Our recently approved non-motorized transportation plan recommends spending another $300,000 to install RRFBs at another 24 sites. The RRFBs are attractive because they are cheaper than regular traffic signals (green-yellow-red) or HAWK signals (flashing yellow-red-flashing red). As Kathy Griswold noted in her comments to Council, our pedestrian safety efforts are marred by doing things on the cheap.

Rather consistently, those who spoke at the Council meeting asked for improved engineering and increased traffic enforcement. I think improved engineering means something better than flashing lights. I assume that increased enforcement will require additional police officers. The soon to begin budget process will show whether those who sought to preserve our unique law will continue to support the expensive engineering and enforcement they have asked for.

By: Chuck Warpehoski Chuck Warpehoski Wed, 04 Dec 2013 04:18:52 +0000 re: jaywalking, the UTC allows pedestrians to cross at locations other than crosswalks, but requires that they yield the right of way to drivers:

R 28.1706 Rule 706. Pedestrians; yielding right-of-way; violation as civil infraction.
(1) Every pedestrian who crosses a roadway at any point other than within a marked crosswalk at an
intersection shall yield the right-of-way to all vehicles on the roadway.
(2) A person who violates this rule is responsible for a civil infraction.

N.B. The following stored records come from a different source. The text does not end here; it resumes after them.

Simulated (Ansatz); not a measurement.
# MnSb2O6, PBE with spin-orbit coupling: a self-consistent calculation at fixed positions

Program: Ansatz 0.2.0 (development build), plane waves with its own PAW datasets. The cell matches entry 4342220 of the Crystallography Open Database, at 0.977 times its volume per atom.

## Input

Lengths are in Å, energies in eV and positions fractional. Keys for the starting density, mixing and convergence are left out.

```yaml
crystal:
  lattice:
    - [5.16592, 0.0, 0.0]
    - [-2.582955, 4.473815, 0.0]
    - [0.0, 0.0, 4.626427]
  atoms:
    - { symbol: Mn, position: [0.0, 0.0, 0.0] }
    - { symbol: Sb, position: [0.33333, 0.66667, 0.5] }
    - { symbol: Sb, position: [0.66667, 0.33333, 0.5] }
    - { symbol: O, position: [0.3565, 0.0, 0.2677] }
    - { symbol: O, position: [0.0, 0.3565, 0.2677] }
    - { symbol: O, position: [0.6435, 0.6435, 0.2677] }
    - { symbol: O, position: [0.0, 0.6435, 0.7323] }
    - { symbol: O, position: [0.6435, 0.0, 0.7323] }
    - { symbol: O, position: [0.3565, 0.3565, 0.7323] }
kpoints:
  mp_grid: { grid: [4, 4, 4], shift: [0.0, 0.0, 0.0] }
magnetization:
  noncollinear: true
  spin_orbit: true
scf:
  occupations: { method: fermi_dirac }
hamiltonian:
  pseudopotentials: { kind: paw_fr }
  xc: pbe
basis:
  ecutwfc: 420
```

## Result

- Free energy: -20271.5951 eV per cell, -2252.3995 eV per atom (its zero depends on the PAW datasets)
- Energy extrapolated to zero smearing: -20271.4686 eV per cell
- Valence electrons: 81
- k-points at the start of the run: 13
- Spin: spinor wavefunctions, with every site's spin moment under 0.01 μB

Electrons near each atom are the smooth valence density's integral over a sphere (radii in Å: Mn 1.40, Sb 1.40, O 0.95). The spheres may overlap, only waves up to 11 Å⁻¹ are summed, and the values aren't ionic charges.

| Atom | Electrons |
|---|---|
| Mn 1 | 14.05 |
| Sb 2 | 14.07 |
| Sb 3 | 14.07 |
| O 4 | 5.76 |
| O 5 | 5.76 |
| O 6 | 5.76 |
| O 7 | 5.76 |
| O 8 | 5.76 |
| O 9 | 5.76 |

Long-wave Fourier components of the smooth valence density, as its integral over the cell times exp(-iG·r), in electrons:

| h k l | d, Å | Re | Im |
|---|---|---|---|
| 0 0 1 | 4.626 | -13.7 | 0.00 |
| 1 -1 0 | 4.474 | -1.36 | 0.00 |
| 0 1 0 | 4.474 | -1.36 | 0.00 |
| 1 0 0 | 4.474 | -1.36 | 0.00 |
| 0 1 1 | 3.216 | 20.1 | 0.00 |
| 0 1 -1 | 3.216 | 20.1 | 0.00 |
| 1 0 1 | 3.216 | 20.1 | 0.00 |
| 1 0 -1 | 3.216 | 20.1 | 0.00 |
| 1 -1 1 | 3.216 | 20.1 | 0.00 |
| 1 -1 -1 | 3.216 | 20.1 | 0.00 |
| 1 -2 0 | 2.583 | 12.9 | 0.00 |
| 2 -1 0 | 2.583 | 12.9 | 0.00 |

By: Vivienne Armentrout Vivienne Armentrout Wed, 04 Dec 2013 02:37:09 +0000 I’ve been told that jaywalking is not illegal in Michigan. Don’t know if that is true. But I agree that if everyone follows traffic rules (including no one jaywalking, but instead going to proper pedestrian crosswalks), everything would be safer. Bicyclers should obey traffic signals. Pedestrians should cross at crosswalks. Drivers should stop at stop signs and not bust through red lights.

When people ignore the common rules of traffic behavior, it makes everyone behave badly.

I’ll repeat that we need better enforcement of any and all traffic rules that we can enforce. More police, please, Council.

(I agree, as a driver I’ve been more aware of crosswalks, too. But as a pedestrian, I’ve seen a lot of inconsiderate behavior on the part of drivers.)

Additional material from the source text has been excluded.